A collective of bibliophiles talking about books. Book Fox (vulpes libris): small bibliovorous mammal of overactive imagination and uncommonly large bookshop expenses. Habitat: anywhere the rustle of pages can be heard.
Ok, I admit it – the title above is just a tad exaggerated (for poetic effect, you know), but it’s perfectly true to say ebooks have, if not saved my writing career (I don’t have one: it’s my vocation. My career is as a University PA) then at least given it a thoroughly delightful and much needed shot in the arm.
I’ve been a jobbing fiction writer for about twelve years now. When I started out in Y2K, I did what I was told to do: I won or was shortlisted in a good mix of mainstream competitions and then spent a long time hunting down elusive agents and publishers in order to get that supposedly desirable paperback book deal. I came close a couple of times, and once even had an agent for a while but it never happened for me. What paperback deals I did get were with very small publishers who didn’t sell much, and I also self-published a couple of other novels with Lulu, including Thorn in the Flesh, which was longlisted in the 2006 CWA Debut Dagger Awards. Ah, happy memories.
When I started writing seriously I promised myself ten years to make some kind of success of it so about two or three years ago, I gave careful consideration to not writing any more as it was becoming too much effort for very little reward. Then, slowly but surely, I began to get more ebook deals with commercial e-publishers, and actually began to sell my books regularly, if not in large numbers.

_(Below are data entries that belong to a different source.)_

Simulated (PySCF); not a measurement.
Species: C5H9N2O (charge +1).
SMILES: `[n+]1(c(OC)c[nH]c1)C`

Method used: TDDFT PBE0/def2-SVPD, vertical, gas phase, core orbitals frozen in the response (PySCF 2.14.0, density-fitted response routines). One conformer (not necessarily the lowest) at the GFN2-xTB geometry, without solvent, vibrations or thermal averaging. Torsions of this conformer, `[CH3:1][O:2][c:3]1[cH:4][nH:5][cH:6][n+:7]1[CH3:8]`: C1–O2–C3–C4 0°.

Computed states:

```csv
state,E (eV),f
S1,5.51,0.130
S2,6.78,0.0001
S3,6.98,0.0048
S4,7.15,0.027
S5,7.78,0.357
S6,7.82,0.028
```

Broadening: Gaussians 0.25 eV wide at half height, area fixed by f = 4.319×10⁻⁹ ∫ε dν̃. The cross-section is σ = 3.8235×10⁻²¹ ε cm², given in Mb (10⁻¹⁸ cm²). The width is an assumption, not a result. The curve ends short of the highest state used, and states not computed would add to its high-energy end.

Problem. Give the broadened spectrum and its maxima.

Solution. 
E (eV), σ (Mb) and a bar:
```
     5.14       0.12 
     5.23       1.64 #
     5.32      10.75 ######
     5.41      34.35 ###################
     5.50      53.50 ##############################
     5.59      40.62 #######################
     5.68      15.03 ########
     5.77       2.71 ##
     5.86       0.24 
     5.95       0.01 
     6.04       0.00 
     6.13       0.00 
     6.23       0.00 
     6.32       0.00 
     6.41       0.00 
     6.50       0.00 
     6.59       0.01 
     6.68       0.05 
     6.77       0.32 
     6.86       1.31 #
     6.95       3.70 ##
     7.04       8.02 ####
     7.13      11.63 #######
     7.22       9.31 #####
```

What I find very interesting indeed is that now most of my best-selling work is short stories. I think the rise of the e-reader has given a whole new lease of life to writers, such as myself, who happily write short stories as well as novels as we can sell our work individually to a variety of publishers without having to spend years getting a collection together for paperback publication. Readers enjoy short stories more than the mainstream press would have us believe, and they’re getting these stories via e-readers. These days, my stories are published by Amber Allure Press (gay erotic romance), Untreed Reads (literary, lesbian and biblical fiction), Riptide Publishing (gay erotic/literary) and Musa Publishing (gay romance).
Later this year, my first children’s book, The Origami Nun, is being epublished by Karabeth Publishing under my pseudonym Lori Olding, and I’ve just been commissioned to write a gay short story for a specific line at Amber Allure Press which I’m currently working on. So, because of ebooks there are at last other perfectly viable outlets for the overlooked writers amongst us.
And, as you can see, a large part of the joy of being an ebook writer for me is the astonishing opportunity to write for publication in a wide variety of genres. I really hate the thought of sticking to just one type of fiction. I don’t read just one type and never have, so why should I be constrained to write it? I love romance, thrillers, historical fiction, literary fiction, comedy, fantasy and everything I can think of really, except I’m not that keen on graphic horror. On my “now reading” shelf is a gay erotic short story, a Christian book, a romantic comedy, a poetry collection and an historical biography. This is the kind of literary freedom ebooks have given me which I don’t think I’d ever have found in the mainstream paperback press.
In addition, as a super-keen reader, I also welcome the rise of the ebook. Not as a replacement for the paperback, but as a marvellous addition to the family. After all, TV hasn’t replaced cinema, and computers don’t mean people no longer need pens – there’s a place for all these riches in our lives, and paperbacks and ebooks are no different. They’re not in competition with each other, but are instead complementary to each other – long live them both! That said, I must admit that my eyesight rejoices in the fact that I can make the font of an ebook larger (thank goodness) and my bank balance rejoices in the relative cheapness of ebooks. My husband is also very happy indeed that my holiday book packing is now only one Kindle, and he no longer has to pay extra for taking my huge numbers of paperbacks abroad in a stuffed-to-the-brim suitcase …
So for me, and speaking both as a writer and a reader, ebooks are a blessing and a delight. Anything that gives more opportunities to hard-working good quality writers and widens the choices of book formats available to readers gets my vote. Happy e-reading to all.
[Anne is a part-time writer and full-time reader, originally from Essex and now living in Surrey. Her latest ebook is literary paranormal short story, The Gift of the Snow, published by Untreed Reads.]